Tuesday, July 15, 2008

A few years ago, I became friends with this guy named Sandor. It’s pronounced “Shon-door”. He’d explain his strange name, that it’s not really that strange -- his parents are Hungarian, and Sandor is just the Magyar version of Zander, or Alexander. Basically, in Budapest he’d be “Alex”. Kinda the way John takes on new forms in other countries -- Sean, Ian, Juan, Ivan, etc…

I thought of this recently in light of Brangelina’s bizarre babes -- Knox Leon, Vivienne Marcheline, Pax, Zahara, Pile o’Shit, Klaatu, Barada, Nikto…

And when Sandor gave the origin of his name, I realized something about my own family. See, my grandfather was Hungarian, too. Well, technically he was from what’s now Slovakia, but back then it was Czechoslovakia, which was part of the Austro-Hungarian Empire, so it was all one big slovenly Slavik mess. Anyway…

My grandfather’s name was Nandor, which seemed funny to me as a kid. But what was also funny was how everyone I knew called him Fred. Why Fred? Why not something that sounds closer to Nandor? Like Nathan or Andrew? The incongruity seemed to be along the lines of how some Asian people find that no one in the U.S. can pronounce Hritik or Toshiro or Li Xiaolóng, so they Americanize themselves as, say, “Bruce”.
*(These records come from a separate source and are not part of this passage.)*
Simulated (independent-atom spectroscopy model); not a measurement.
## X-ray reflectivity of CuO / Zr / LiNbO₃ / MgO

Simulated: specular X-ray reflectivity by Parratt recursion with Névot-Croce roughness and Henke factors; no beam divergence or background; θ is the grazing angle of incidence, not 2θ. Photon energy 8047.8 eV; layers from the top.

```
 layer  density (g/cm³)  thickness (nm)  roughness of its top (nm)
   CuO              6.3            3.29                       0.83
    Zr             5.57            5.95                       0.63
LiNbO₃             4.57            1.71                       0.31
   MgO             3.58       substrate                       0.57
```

How else do you explain Nandor becoming Fred? Those immigration workers at Ellis Island or wherever screwed everything up.

Except Nandor was the Hungarian version of Fernando, which is a variation on, you guessed it -- Fred. I only realized this a few years ago after meeting Sandor aka Alex. No big deal, but I can’t believe it took me that long to make the connection.

But I still say Knox Pitt is a stupid name.